From the first shot of the Warner Brothers trademark morphing into the Bat logo, Batman & Robin announces itself as a branding initiative and new product launch more than a movie. Things don't improve with a series of an utterly gratuitous close-up of Clooney's ass and crotch, a reveal of a new, improved Batmobile that now apparently has a disco ball under the hood, and Chris O'Donnell's first lines of dialogue: "I want a car. Chicks dig the car." Then there's Clooney's retort: "This is why Superman works alone." Who knew creepy human muppet Bruce Villanch was ghostwriting Batman's quips?

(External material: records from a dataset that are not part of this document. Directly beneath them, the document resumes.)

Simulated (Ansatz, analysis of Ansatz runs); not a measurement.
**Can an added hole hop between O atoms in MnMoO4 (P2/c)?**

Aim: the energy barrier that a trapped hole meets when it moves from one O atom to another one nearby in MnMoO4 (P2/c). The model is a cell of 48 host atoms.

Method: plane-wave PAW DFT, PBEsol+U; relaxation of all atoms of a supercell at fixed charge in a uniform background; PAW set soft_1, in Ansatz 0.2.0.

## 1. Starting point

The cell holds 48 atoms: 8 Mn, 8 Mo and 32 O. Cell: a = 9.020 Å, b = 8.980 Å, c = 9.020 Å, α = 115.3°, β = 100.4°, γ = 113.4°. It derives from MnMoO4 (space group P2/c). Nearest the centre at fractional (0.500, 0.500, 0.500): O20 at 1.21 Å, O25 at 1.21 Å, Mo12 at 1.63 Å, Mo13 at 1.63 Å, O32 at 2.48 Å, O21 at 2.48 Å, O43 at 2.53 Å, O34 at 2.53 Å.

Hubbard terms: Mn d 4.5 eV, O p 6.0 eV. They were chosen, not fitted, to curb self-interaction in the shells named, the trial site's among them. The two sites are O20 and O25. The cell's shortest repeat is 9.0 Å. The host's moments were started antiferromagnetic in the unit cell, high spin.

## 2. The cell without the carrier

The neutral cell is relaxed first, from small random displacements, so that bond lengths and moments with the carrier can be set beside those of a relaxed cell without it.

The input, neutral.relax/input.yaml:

I must concede I have a semi-hidden agenda in revisiting this movie. I've stated before that I want this feature to serve as a clearinghouse for de-contextualized bad movie dialogue. Here, for your reading "pleasure," is a semi-complete list of all the terrible cold-themed quips Arnold Schwarzenegger's Mr. Freeze makes over the course of the film: "The ICEMAN cometh" "I'm afraid my condition has left me COLD to your pleas of mercy." "You are not sending me to the COOLER" "What killed the dinosaurs? The ICE Age!" "Can you feel it coming? The ice cold of space! At 30,000 feet your heart will freeze and beat no more! After you're frozen, your icy tomb will plummet back to Gotham! Freeze well!" "Stay COOL, Bird Boy" "Can you be cold, Batman? You have eleven minutes to thaw the Bird." "Alright everyone. Chill" "Cool party" "It's a cold town" "Allow me to break the ice. My name is Freeze. Learn it well for it is the chilling sound of your doom." "Their bones will turn to ice! Their blood will freeze in my hands!" "First I will turn Gotham into an icy graveyard. Then I will pull Batman's heart from his body and feel it freeze in my hands." "If revenge is a dish best served cold, put on your Sunday finest. It's time to feast!" "Tonight hell freezes over!" "Let's kick some ICE" "Tonight's forecast: A FREEZE is coming!" "Freeze in hell, Batman!" "Prepare for a bitter harvest. Winter has come at last!"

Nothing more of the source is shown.